Exercise 8.6 of Section 8 of Humphreys book
Compute the basis of $\mathfrak{sl}(n,F)$ which is dual (via the Killing form) to the standard basis.
Let $L=H\oplus (\bigoplus_{\alpha \in \Phi} L_\alpha)$ be the Cartan decomposition of $L$ for a fixed maximal toral subalgebra $H$. The standard basis that he refers is the set $\{x_\alpha, y_\alpha, h_\alpha: \alpha \in \Phi\},$ where $x_\alpha \in L_\alpha, y_\alpha \in L_{-\alpha}$ and $h_\alpha$ satisfies $h_\alpha = [x_\alpha,y_\alpha]$. Denoting by $\kappa(x,y)$ the Killing form of $L$, it turns out that $h_\alpha = \frac{2}{\kappa(t_\alpha,t_\alpha)} t_\alpha,$ where $t_\alpha\in H$ is the unique element satisfying $\alpha(h) = \kappa(t_\alpha,h), h \in H$.
My attempt: For each $\alpha \in \Phi$, define $e_\alpha = \frac{\kappa(t_\alpha,t_\alpha)}{2} y_\alpha$, so we see that
$ [x_\alpha,e_\alpha] = \frac{\kappa(t_\alpha, t_\alpha)}{2}h_\alpha = t_\alpha.$
On the other hand, since $e_\alpha \in L_{-\alpha}$ and $x_\alpha \in L_\alpha$, by a result in the book we have $$[x_\alpha, e_\alpha] = \kappa(x_\alpha, e_\alpha)t_\alpha. $$
Since $t_\alpha \neq 0$, it follows that $\kappa(x_\alpha, e_\alpha) =1$. Also, by a result in the book we have $\kappa (L_\beta, L_{-\alpha}) = 0$ for every $\beta \neq \alpha$ and $H$ being orthogonal (wrt to $\kappa$) to $L_{-\alpha}$, shows that $e_\alpha$ is the dual of $x_\alpha$.
Similar argument shows that $f_\alpha = \frac{\kappa(t_\alpha,t_\alpha)}{2}x_\alpha$ is the dual of $y_\alpha$.
But I cant find the dual of each $h_\alpha$. Initially, I tought that $g_\alpha = t_\alpha/2$ would do the trick, but I cant show that this is orthogonal to any other $h_\beta, \beta\neq \alpha$.
Any help? Thank you.
Let $\ell=n-1$ and $\alpha_1,...,\alpha_\ell$ a system of simple roots in the usual ordering. Abbreviate $h_i := h_{\alpha_i}$. You already noticed that the CSA $\mathfrak h = \mathrm{span}(h_1,..., h_\ell)$ is orthogonal wrt the Killing form to all the root spaces, so it suffices to look at the restriction of the Killing form to $\mathfrak h$ and find the dual basis to $(h_1, ..., h_\ell)$ here. Now on this, the Killing form is given by [EDIT: corrected scaling thanks to Hetong Xu's comment]

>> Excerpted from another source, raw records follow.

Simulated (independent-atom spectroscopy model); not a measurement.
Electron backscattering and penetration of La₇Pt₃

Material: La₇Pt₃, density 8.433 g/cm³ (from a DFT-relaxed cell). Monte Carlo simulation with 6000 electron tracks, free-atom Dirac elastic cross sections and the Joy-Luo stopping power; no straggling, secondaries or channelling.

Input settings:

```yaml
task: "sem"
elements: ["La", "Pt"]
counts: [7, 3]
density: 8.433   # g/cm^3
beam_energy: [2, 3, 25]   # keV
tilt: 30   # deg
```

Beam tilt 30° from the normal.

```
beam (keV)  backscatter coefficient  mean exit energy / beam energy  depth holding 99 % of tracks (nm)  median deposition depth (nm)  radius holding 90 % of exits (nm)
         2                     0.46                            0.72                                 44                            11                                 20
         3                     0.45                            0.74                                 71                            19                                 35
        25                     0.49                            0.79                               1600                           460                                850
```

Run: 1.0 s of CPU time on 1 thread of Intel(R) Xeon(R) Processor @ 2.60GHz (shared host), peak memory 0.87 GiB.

$$(*) \qquad \qquad \kappa(h_i, h_j)= \begin{cases} 2(\ell+1) \text{ if } i=j \\ -1(\ell+1) \text{ if } j =i\pm1 \\0 \text{ else} \end{cases}.$$
So setting $h_i^* := \sum_{j=1}^\ell a_i^{j} h_j$ you see that for each $i$, the condition $\kappa(h_i^*, h_j)= \delta_{ij}$ translates to $\ell$ equations in $\ell$ variables which are easily solved through backwards substitution. E.g. for $i=1$, we get [EDIT: corrected some typos as well]
$$\begin{align} (\ell+1)(2a_1^1-a_1^2)&=1\\ (\ell+1)(-a_1^1+2a_1^2-a_1^3)&=0\\ (\ell+1)(-a_1^2+2a_1^3-a_1^4)&=0\\ ...\\ (\ell+1)(-a_1^{\ell-2}+2a_1^{\ell-1}-a_1^\ell)&=0\\ (\ell+1)(-a_1^{\ell-1}+2a_1^{\ell})&=0 \end{align}$$
(where one can scrap the factor $\ell+1$ in all but the first line) which is solved by $a_1^j=\dfrac{\ell-j+1}{(\ell+1)^2}$ i.e.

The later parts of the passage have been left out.